Thousands of people took to the streets of Paris and around France in a mass show of anger against anti-Semitism and intolerance following the slaying of an 85-year-old Holocaust survivor.
The wide avenue leading out of Place de la Nation in Paris was a sea of people Wednesday evening. Young and old, rabbis and schoolchildren walked shoulder to shoulder. Some brandished angry banners: “I am Jewish,” read one, “but I’m neither rich, nor a banker, nor do I have a hooked nose.”
Protester Alain Beit is happy about the big turnout — it’s about time, he said.
“I’m Jewish and also I’m gay,” he said. “We’re in the middle of two different kinds of hate — anti-Semitism ... but we also feel the hate against the LGBTQ people.”
The march comes nearly a week after the stabbing death of Holocaust survivor Mireille Knoll, 85, in her apartment not far from here. Two men have been arrested in her slaying, which police believe was motivated by anti-Semitism. It is the latest in a string of at times horrific anti-Semitic attacks over the past decade, including a 2015 terrorist strike on a Kosher supermarket. A record number of French Jews have emigrated to Israel in recent years.
Jews and non-Jews marched together. Valerie Bougault walked with a Jewish friend and her son.
“I’m here because it’s absolutely unbelievable in 2018 to have an anti-Semitic … whether it’s done by little crooks, or its ideological, it’s absolutely unbelievable. In France, we do have to make an effort in the schools, in the suburbs, everywhere,” Bougault said.

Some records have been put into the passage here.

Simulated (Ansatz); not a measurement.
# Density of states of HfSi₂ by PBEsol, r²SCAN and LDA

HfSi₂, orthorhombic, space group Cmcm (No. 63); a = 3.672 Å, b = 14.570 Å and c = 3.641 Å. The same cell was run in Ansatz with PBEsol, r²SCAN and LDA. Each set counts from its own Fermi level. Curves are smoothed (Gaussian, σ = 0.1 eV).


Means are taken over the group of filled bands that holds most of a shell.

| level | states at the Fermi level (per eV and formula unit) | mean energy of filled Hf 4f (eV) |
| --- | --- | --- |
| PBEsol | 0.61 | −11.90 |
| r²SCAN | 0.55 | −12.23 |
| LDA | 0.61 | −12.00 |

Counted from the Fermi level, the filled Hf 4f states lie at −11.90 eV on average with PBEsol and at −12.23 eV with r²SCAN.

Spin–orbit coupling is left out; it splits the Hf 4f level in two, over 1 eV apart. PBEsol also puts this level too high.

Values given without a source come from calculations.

Interviewed before the march, Jewish Consistory President Joel Mergui says while anti-Semitism hasn’t necessarily gotten worse, attacks and aggressions against Jews continue to grow. It’s serious, he says, that the country hasn’t been able to find a solution to issues like anti-Semitism, radical Islam and terrorism.
Not everyone was welcome at the march. Far-right leader Marine Le Pen and far-left politician Jean-Luc Melenchon made an appearance to jeers from the crowd. Earlier, Jewish leaders said they were not welcome.
The march caps a day that marked another hate crime, as French President Emmanuel Macron paid tribute to police officer Arnaud Beltram who sacrificed his life in an Islamist attack last Friday — the same day Knoll was killed. Macron, who also attended Knoll’s funeral Wednesday, called her death a barbaric act and vowed to fight anti-Semitism.